Ten days ago, Linton Weeks posted a provocative piece on the NPR.org blog page that generated much huffing and puffing in the blogosphere about the sidebar on funny trade association names, yet few comments from association execs on Weeks' headlined question: Time for Associations to Trade in Their Past?
Weeks cites futurist Jim Carroll, author of Ready, Set, Done: How to Innovate When Faster is the New Fast, to make the argument. "In 2010 Carroll wrote that many of the trade groups 'remain stuck in a rut of complacency,' they:
- deliver the same old program.
- focus on the same old issues, generate the same old knowledge, plan the same old conference, and have their agenda managed by the same old membership has-beens.
- bemoan the fact that membership is declining; that the Millennials seem to have little time or inclination to join them; and that the world is just becoming, well, too complex to deal with."
"'So they form a committee, hire a consultant, study the issue, and lull themselves into a false sense of future-security. By doing so, they are almost guaranteeing themselves a march into oblivion.'"
"If an association 'doesn't evolve at the same pace,' Carroll says today, 'or doesn't keep up, or doesn't define the future, it risks becoming obsolete.'"

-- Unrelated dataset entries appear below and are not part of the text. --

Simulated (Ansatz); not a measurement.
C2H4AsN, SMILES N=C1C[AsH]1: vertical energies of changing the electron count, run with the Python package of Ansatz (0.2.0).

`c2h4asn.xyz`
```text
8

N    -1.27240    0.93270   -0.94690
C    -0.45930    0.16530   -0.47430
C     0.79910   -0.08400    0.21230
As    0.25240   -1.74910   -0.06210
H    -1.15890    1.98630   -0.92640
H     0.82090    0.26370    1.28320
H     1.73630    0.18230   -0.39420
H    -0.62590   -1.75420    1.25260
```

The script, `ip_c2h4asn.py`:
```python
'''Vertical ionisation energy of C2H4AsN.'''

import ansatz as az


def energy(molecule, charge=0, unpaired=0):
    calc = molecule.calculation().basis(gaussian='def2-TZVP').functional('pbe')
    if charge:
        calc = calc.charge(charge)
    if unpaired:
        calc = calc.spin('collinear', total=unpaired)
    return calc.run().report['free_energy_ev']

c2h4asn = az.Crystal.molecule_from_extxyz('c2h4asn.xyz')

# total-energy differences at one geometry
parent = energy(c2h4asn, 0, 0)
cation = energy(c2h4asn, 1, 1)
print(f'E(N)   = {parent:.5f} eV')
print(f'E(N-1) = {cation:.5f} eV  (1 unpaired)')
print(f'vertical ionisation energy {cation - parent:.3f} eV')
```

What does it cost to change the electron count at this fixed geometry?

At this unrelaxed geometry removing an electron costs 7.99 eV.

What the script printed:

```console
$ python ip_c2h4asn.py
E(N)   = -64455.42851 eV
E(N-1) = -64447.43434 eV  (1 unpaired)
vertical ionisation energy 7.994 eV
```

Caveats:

Fair enough. John Graham then makes the case for relevancy, noting the formation of new trade groups lobbying for emerging industries. Weeks agrees: "... Washington without associations would be like New York without hipsters or Los Angeles without starlets."
As a grab from my Associations 2030 essay is included, I wanted to add a comment, but that option is now closed. I missed the wave, vegging out in the Tuscan countryside that week. So thanks to Rhea Blanken BTW for forwarding the link to me!